June 1, 2005
Lies, Damned Lies
Strikeouts and Hitter Projections
Here's a secret: strikeouts are a good thing for a young power hitter.
That quote is mine, from a chat session about four weeks ago. It's pretty tempting to come up with punchy, ill-considered one-liners like that when in the midst of a chat, and indeed the comment triggered plenty of e-mails, as well as a persuasive counter-argument by Rich Lederer. So let me try and explain myself a little bit more thoroughly.
My comment was based on something I discovered when revising PECOTA a couple of years ago. Specifically, I found that when everything else is held equal, higher strikeout rates have a somewhat positive predictive effect on power output. For example, the regression equations I use for PECOTA suggest that--all else being equal--45 extra strikeouts in the previous year are "worth" about one additional home run in the upcoming year. The effect is not enormous, but it's there, and it's one reason why folks like Adam Dunn and Hee Seop Choi and Wily Mo Pena tend to get such favorable PECOTA projections.
Strikeout rates also have an inverse predictive effect on base hits, and consequently on batting average (to be a bit more specific, a player who strikes out more can be expected to have somewhat fewer singles; there is no discernable impact on his predicted rate of doubles or triples). This is to be expected. While hitters' batting averages on balls in play do not exhibit the same strong regression to the mean that pitchers' BABIPs do, hitter BABIP is at least somewhat a matter of luck, and you can't get lucky if you don't put the ball in play.
Finally, all else being equal, strikeouts have a positive predictive effect on walk rate, as both strikeouts and walks tend to result from going deep into the count.
Further complicating things is that these general principles can also have some quirky effects depending on the particular characteristics of the player. For example, PECOTA predicted Albert Pujols, a hitter who does not strike out very much, to have a batting line this year of .334/.419/.633. If we go back in the system and double Pujols' previous strikeout rates, PECOTA instead comes up with a projection of .325/.411/.633. Pujols' expected BA has declined by about 10 points; he makes up for some of this with a 10-point increase in his expected isolated power and a slight increase in his "isolated walk rate," but the overall effect on his value is negative. PECOTA is happy, in other words, that Pujols does not strike out very much.

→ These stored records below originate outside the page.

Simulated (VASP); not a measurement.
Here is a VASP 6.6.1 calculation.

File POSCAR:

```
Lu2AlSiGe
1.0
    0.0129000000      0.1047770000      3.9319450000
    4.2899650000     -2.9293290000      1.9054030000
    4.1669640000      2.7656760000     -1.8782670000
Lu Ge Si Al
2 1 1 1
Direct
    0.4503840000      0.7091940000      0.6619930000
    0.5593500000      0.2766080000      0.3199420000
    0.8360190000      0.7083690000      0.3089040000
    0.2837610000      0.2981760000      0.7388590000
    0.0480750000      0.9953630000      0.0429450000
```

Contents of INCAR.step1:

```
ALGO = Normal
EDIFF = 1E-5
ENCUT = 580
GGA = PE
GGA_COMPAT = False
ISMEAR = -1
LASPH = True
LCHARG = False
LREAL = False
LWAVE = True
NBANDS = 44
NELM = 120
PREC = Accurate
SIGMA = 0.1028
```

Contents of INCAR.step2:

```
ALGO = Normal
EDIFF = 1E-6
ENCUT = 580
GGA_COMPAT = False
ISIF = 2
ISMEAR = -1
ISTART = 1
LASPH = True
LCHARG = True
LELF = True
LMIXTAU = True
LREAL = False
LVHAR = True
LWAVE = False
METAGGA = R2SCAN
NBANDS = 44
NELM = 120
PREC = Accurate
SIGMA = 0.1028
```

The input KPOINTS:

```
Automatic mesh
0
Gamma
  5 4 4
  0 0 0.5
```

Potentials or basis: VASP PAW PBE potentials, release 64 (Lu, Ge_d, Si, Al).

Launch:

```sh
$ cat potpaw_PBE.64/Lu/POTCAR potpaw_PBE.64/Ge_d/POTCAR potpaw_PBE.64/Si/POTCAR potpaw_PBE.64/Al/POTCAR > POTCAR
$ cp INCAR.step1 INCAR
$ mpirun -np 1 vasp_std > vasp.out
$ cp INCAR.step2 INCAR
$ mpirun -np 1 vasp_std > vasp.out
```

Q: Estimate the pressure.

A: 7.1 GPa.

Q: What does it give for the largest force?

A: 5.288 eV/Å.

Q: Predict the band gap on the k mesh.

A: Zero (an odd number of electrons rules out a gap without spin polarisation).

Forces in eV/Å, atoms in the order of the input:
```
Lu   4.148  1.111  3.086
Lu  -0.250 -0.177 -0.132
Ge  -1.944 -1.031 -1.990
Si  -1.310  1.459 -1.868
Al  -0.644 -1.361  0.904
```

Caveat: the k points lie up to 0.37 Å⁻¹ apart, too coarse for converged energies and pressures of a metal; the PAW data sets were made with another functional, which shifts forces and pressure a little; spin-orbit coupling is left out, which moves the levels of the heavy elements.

On the other hand, if we perform a similar exercise for Adam Dunn, we get the opposite result. Dunn, with his actual strikeout rate, had a PECOTA projection of .270/.395/.562. If we cut Dunn's historic strikeout rate in half, PECOTA instead retrieves a projection of .276/.390/.539. The slight increase is batting average is not worth the significant declines in walk rate and isolated power, and Dunn's overall projection is notably worse. PECOTA is happy that Dunn does strikeout often.
This stuff is complex. PECOTA is not just using the regression equations I've discussed above, but also a complicated system of adjustments based on comparable players. In fact, the whole motivation for PECOTA is to identify certain player typologies, and to understand how these player typologies progress over time. A player with the Pujols typology…
…will develop better with a lower strikeout rate, but a player with the Dunn typology …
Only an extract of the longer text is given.